June 4, 2008

The Sunlight on the Garden

I like poetry. I liked it even when I didn't understand it, because good poetry is like music -- you appreciate it by hearing it. I remember one poem that read a long time ago, and have never really forgotten, and it's not a highly fancied one or one that's often fed to students of classics and poetry. It was written by Louis MacNeice and is titled The Sunlight on the Garden.

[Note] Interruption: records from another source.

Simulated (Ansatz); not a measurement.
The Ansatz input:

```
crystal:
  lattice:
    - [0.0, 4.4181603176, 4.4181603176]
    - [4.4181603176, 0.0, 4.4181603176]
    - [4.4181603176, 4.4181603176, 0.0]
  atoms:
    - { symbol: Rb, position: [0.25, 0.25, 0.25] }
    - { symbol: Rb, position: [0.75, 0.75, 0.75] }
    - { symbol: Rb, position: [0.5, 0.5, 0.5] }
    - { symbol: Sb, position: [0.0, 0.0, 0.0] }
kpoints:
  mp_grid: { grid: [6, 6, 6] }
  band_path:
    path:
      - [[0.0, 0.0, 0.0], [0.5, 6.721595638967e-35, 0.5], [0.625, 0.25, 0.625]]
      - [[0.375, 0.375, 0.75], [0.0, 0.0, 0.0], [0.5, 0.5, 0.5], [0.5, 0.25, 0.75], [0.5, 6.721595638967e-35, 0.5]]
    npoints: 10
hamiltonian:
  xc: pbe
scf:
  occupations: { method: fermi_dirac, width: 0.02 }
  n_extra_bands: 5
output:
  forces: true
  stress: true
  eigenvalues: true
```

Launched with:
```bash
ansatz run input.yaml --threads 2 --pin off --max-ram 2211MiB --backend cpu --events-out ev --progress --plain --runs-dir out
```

I am reproducing it here. The first stanza is just beautiful.
The sunlight on the garden
Hardens and grows cold,
We cannot cage the minute
Within its nets of gold,
When all is told
We cannot beg for pardon.

Our freedom as free lances
Advances towards its end;
The earth compels, upon it
Sonnets and birds descend;
And soon, my friend,
We shall have no time for dances.

The sky was good for flying
Defying the church bells
And every evil iron
Siren and what it tells:
The earth compels,
We are dying, Egypt, dying

And not expecting pardon,
Hardened in heart anew,
But glad to have sat under
Thunder and rain with you,
And grateful too
For sunlight on the garden.
Beautiful, but vague. Like U2's lyrics. Hence timeless. Apparently, it was written by Louis after his wife had left him for someone else. If that influenced this work, the net effect is saddened. Even without that knowledge, the poem remains nostalgic, a tad wistful and jumps from one idea to another, thought it ends on a positive note. I have drawn pleasure and perhaps strength from it over many years, and at times I've felt that it contains infinite wisdom, constructed as it is with universal themes of loneliness, regret, alienation and acceptance.